What motivates you to click an author’s purchase link? (Note: I only received around 50 responses to this question.) Here are two responses that capture the essence of the responses.

  • I’ve belonged to a group on Yahoo for three years now, and there are certain authors who actually participate in conversations, give and take. It’s about more than their book. I usually buy these authors’ books.
  • What motivates me to buy an author’s book is feedback, reviews, reading the synopsis and reading the samples. Also if they’re a new author overall promotion (friendly in groups) will help in making me more willing to give them a try.

Let’s say you read a novel. Now what about the novel makes you not want to read another book by this author?

  • Over 100 answered this and almost all of them said poor editing. I’m an editor so followed up with many of the respondents and asked what they meant by editing. The majority of them said the manuscript needed to be proof read. Many of them said the plots had holes or inconsistencies and such.
  • There were a few responses such as the back cover blurb didn’t match the book, but otherwise, the readers said they just didn’t like the author’s style.
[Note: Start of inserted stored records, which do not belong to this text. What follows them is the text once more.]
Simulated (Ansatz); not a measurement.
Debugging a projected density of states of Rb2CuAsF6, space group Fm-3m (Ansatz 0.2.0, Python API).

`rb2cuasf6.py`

What do you think about free and $ 0.99 eBooks? I received mixed reviews on this question. Of the 77 who answered, here are the replies that captured the main themes.

  • I like the cheap books to get to know an author. I find a lot of them are poorly edited. I’ve noticed a lot of free eBooks on Amazon lately that aren’t too bad. Much better than the $0.99 eBooks.
  • I will not purchase another $ 0.99 eBook or download a free eBook unless I know the author. I can’t stand another poorly edited book.

I’m sure none of the responses were a surprise, and this was by no means a scientific study, but many times we (authors) get so in the promote-promote-promote mode that we don’t realize we are turning off our readers. Learn from what’s been said by the readers.

Deatri King-Bey

Please help your fellow authors by sharing posts you find helpful.


Don’t have a copy of Become A Successful Author? What are you waiting for? Become A Successful Author will be used in the “How To Write That Novel” course at Chicago State because it covers everything from branding to writing to editing to formatting and uploading electronic and print books to marketing and so much more. Your time is money. Look at all the time, thus money, you’ll save by ending your search for answers: Purchase Become A Successful Author (eBook) for only $4.99 from: Amazon (US), Amazon (UK), Barnes & Noble  or print copies for only $7.99 by using the Contact page of this website and tell Dee know how many copies you’d like and shipping address. She’ll email the ordering information.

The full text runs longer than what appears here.